The Big Broadcast was born almost by accident. On Sunday, December 31, 1972, the last of the three "official" hosts of WFUV's In the Mood failed to arrive by 11 PM, leaving an eighteen year old Fordham freshman in charge of the one hour program. "When nobody showed up the next week," says Rich Conaty, "I renamed the show The Big Broadcast and locked the door to the studio, in case any of those guys tried to get back in!"

The focus of the program, 1920s and 30s pop and jazz, hasn't changed since the 1970s, but it has expanded to four hours, drawing from a growing library of 40,000 CDs, LPs and original 78 RPM recordings.

"We're enormously proud of Rich," said WFUV General Manager Chuck Singleton. "His encyclopedic knowledge of that musical era - and his unbridled enthusiasm for it - have earned him of all ages, from senior citizens to young hipsters."

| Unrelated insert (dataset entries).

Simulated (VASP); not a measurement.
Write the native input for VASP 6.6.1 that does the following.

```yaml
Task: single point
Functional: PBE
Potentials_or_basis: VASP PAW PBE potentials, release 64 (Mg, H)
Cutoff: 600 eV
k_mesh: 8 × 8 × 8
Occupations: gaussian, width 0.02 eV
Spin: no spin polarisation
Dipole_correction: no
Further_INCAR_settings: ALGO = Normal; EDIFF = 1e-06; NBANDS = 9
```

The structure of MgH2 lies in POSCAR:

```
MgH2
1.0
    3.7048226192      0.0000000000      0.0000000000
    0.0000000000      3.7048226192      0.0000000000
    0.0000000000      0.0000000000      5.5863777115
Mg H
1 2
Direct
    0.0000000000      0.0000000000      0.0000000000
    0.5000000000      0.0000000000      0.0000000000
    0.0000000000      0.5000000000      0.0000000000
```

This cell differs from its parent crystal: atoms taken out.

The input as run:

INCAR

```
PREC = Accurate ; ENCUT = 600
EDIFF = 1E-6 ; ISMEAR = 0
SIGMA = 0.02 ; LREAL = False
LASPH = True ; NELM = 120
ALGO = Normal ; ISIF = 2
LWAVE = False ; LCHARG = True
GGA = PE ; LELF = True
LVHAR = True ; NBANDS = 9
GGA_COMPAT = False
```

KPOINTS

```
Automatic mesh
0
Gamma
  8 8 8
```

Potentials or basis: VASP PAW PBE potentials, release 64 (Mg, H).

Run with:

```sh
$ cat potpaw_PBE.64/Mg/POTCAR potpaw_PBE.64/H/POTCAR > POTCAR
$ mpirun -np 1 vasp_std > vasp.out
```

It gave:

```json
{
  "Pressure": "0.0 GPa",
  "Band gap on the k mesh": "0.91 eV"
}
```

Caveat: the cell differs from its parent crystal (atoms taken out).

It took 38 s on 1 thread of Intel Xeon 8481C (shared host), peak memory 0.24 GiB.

Throughout its 40th Anniversary year, The Big Broadcast will also revisit conversations with such music makers as Cotton Club star Cab Calloway and "The Street Singer," Arthur Tracy, both of whom appeared in the 1932 film, The Big Broadcast, "Star Dust" lyricist Mitchell Parish, and Edward Eliscu, who wrote the words to the 1929 song, "Great Day," which has closed The Big Broadcast for 2050+ Sundays.

Although the original artists have gone, The Big Broadcast has been enriched recently by visits from Wall Street Journal columnist, Will Friedwald, band leader Vince Giordano, who appears on HBO's Boardwalk Empire, and Michael Feinstein, who included Conaty in his PBS series, Michael Feinstein's American Songbook.